Tuesday, 08/02/2016 7:09:42 PM

Tuesday, August 02, 2016 7:09:42 PM

Post# of 426304
JL - I don't understand how convertible notes work, but I was intrigued by your quote long ago:

The May 15 2014 change is as follows. $31 million of the aproximate $150 mil in notes will remain as the 2012 agreement states. The remaing $118 million in notes changes as follows. The notes exchange rate to ADSs is 384ADSs/$1000 principal ($2.60/share), but the notes can not be exchanged unless the PPS of the stock is $2.86 or above. Currently at a PPS of $1.37 the correct exchange rate would be 726ADSs/$1000 so this is not currently a bargain. Also the agreement allows the company to force the bond holders into converting or redeming their bonds at the companies discretion.

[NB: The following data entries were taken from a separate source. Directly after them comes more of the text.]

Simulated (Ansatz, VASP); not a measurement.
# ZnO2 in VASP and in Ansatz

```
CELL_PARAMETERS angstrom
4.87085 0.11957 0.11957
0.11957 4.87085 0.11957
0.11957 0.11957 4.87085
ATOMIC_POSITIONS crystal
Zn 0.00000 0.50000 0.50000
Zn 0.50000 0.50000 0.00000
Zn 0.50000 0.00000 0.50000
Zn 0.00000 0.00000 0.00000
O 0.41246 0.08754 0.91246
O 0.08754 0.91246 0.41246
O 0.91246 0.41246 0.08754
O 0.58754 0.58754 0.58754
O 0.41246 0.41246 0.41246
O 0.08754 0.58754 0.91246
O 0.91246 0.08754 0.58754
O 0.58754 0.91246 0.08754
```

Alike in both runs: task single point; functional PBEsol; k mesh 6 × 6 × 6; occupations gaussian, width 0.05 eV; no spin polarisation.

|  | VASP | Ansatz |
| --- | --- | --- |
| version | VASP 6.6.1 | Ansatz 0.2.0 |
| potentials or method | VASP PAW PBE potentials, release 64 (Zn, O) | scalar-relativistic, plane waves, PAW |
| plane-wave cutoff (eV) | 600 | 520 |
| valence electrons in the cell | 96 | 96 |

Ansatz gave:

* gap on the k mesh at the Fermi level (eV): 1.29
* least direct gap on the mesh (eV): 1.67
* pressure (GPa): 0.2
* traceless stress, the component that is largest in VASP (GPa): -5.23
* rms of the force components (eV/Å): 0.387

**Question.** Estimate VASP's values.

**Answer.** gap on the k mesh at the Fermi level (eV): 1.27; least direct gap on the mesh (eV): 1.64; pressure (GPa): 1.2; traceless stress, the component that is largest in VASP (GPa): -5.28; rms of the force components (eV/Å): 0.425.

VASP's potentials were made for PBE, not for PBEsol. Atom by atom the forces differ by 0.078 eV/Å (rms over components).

Does the fact that the pps sliced up through 2.86 mean that a potential 118 million in shares were grabbed via an exchange, thus exploding demand which further magnified the squeeze on commercial/retail shorts? Also, you mentioned that they deployed short sales to neutralize their risk while collecting interest on their note. If and when these note holders decide to exchange (once the pps rises above 2.86), don't they cover their hedge at that point? Am I understanding this correctly? Could this have been a key part of the perfect storm we are wittnessing with the orderly increase in the share price the past 3 days?